When asked for clarification, Snipes emphasizes that he is not saying that a Black woman can not be that type of woman a man wants to come home to. "Not at all," he declares. "Absolutely not. That's the point. I want to come home and I don't want to argue. I want to be pleasing, but if I ask you to get me a glass of water, you're going to say, `Them days is over.' Please. Come on," Wesley says. "A man likes that. I don't know why. It's been that way forever. It makes him proud, you know, like when the guys come over and your lady comes out with a tray of food and says `I made this up for you.' And the guys are like, `Oh man, you've got a great women.' And the man says, `Yeah, I do.' A man will appreciate it when you're kind and when you're nice.
"For successful women, it's hard," he continues, obviously quite comfortable and articulate on the subject of relationships. "The competition is fierce. And if he's a man of success and power who happens to be handsome, of course you're not the only one who thinks he's handsome. But you don't have to punish him because of that once you get with him. Don't punish him because somebody else likes him."
Continuing with his openness, Snipes says he's had his heart broken more than once, and at times by Black women. "Most definitely. Most definitely," he says.
In his new film, the dramatic love-triangle One Night Stand hearts are broken as Snipes' character is caught in a love triangle between two beautiful women--one of whom is blond (Nastassja Kinski), the other Asian (Ming-Na Wen). The film recently won him best actor award at the prestigious Venice Film Festival.
The audience will definitely find elements in the story that they can relate to their own lives, says Snipes. "It raises some very common issues that many of us go through once we get to a level of success or accomplishment, about what would make us happy and what we would change once we accomplish it," says Snipes. "Max [his character] is at a point in his life where he's questioning some of his choices. Not that he's disappointed with his choices or angry with anyone; it's just that sometimes in everybody's life, there is a winter. Max finds himself in a winter, and Karen [Kinski] comes as a spark--that first sign of spring in his life."
Snipes is in the midst of the spring of his career, and winter is nowhere in sight. The 35-year-old actor is determined to work as much and as hard as he can while he's still a hot commodity. Over the past decade or so, he has made more than 20 films, and he has at least a half dozen new projects in the works right now.
"It all just kind of works out," he says of his work. " I try to schedule the work in a way where it doesn't drain on me too much. Like prior to U. S. Marshals, I finished Blade, which is a lot more action, a lot more physically demanding. I chose to work on something after that where there wasn't as much of a physical demand."
Snipes realizes that many people associate him with action films and aren't familiar with his "drama-oriented love stories." With One Night Stand, "I wanted to do something where people would be able to see the brighter side of my work," he says.

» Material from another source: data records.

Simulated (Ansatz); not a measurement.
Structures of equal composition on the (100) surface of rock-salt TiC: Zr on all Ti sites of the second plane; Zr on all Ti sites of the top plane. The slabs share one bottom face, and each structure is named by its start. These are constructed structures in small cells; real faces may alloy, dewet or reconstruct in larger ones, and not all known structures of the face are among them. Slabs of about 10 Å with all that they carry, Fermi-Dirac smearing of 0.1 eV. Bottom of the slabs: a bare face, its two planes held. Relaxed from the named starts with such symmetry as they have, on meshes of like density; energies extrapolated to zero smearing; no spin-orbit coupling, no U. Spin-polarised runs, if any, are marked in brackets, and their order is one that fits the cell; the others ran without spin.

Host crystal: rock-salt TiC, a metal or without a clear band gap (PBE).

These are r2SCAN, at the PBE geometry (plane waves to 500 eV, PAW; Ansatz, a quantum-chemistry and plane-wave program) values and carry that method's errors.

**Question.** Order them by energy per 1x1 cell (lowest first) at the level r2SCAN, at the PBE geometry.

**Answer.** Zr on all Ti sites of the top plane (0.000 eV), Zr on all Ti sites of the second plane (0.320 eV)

When asked if the "passion" in One Night Stand compares to the passion in Jungle Fever, he says: "In terms of the sex, oh, it's great. It's hot. There's some hot stuff in there. But it's very, very tastefully and artistically done. I haven't degraded to pornography yet."
He jokingly adds: "They'll never feature me in Playgirl.... I've done nude scenes, but there are some things that should be left hidden."
One Night Stand originally was written for Nicholas Cage, but Cage was preoccupied with another film. The director sought Snipes because he wanted someone with a strong acting background but who also would be attractive to Nastassja Kinski. "It was never an issue of the interracial aspect at all," Snipes says, adding that "the only thing we don't have in this film is a Sister."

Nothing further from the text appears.